Big-ticket robberies blamed on criminal network in Kingston
Glenroy Sinclair, Assignment Coordinator
The top brass of the Criminal Investigation Branch (CIB) believes that a Kingston-based criminal network is responsible for most of the big-ticket robberies that have taken place since January.
"There is a trend, which is suggesting that a group of persons may be behind some of these robberies," head of the CIB, Assistant Commissioner Ealan Powell, told The Gleaner yesterday afternoon.
The crime chief, who was responding to questions in relation to another major robbery which occurred yesterday, this time at the Tropical Plaza, on Constant Spring Road, St Andrew, stressed that the police now have several suspects under their microscope.
"We are focusing on one or two criminal gangs that could be involved in these robberies," argued Powell.
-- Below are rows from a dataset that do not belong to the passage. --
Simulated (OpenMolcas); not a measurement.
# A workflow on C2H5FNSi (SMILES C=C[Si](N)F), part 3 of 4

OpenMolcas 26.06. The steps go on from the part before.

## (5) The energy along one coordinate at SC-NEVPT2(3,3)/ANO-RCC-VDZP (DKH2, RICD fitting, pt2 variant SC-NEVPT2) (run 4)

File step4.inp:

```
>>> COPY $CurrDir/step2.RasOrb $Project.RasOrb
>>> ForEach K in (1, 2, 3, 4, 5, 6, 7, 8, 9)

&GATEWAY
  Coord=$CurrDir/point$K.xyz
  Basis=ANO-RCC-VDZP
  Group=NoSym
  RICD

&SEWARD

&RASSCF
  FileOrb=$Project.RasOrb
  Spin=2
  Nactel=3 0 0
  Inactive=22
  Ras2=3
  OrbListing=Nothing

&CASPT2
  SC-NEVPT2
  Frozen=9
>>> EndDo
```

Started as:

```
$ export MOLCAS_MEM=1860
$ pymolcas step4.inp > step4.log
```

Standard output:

In yesterday's robbery, one of the senior investigators probing the incident disclosed that shortly after 11 a.m., four men and a woman, clad in ballistic vests, went to the jewellery story, posing as customers.
"They disarmed two security guards of their firearms, then held up the staff before making their escape with a large stash of jewellery," a member of the St Andrew Central CIB told The Gleaner.
Reports are that police investigators were reviewing footage from surveillance cameras in an attempt to establish the identity of the robbers.
combined take
Since January, the combined take from at least five robberies which occurred between a service station on Half-Way Tree Road and Dunrobin Avenue in St Andrew, where an armoured vehicle was held up, as well as the robbery of a jewellery store on King Street, downtown Kingston, and an incident on East Road, in which three security guards transporting $60 million were robbed by gunmen, has amounted to more than $88 million.
"Four persons have since been charged with the East Road robbery and we are looking for several others," said Powell.
The recent incidents have taken six years after former National Security Minister Dr Peter Phillips warned the society to brace for possible "big-ticket robberies" and increased attempts at extortion before crime begins to trend down.
Such developments, Phillips had explained, were likely consequences of the successful dismantling of narcotics-based criminal networks. He had suggested that the impact would have "generated a dynamic of conflict between the criminal groups ... as they seek to replace the income that has been lost".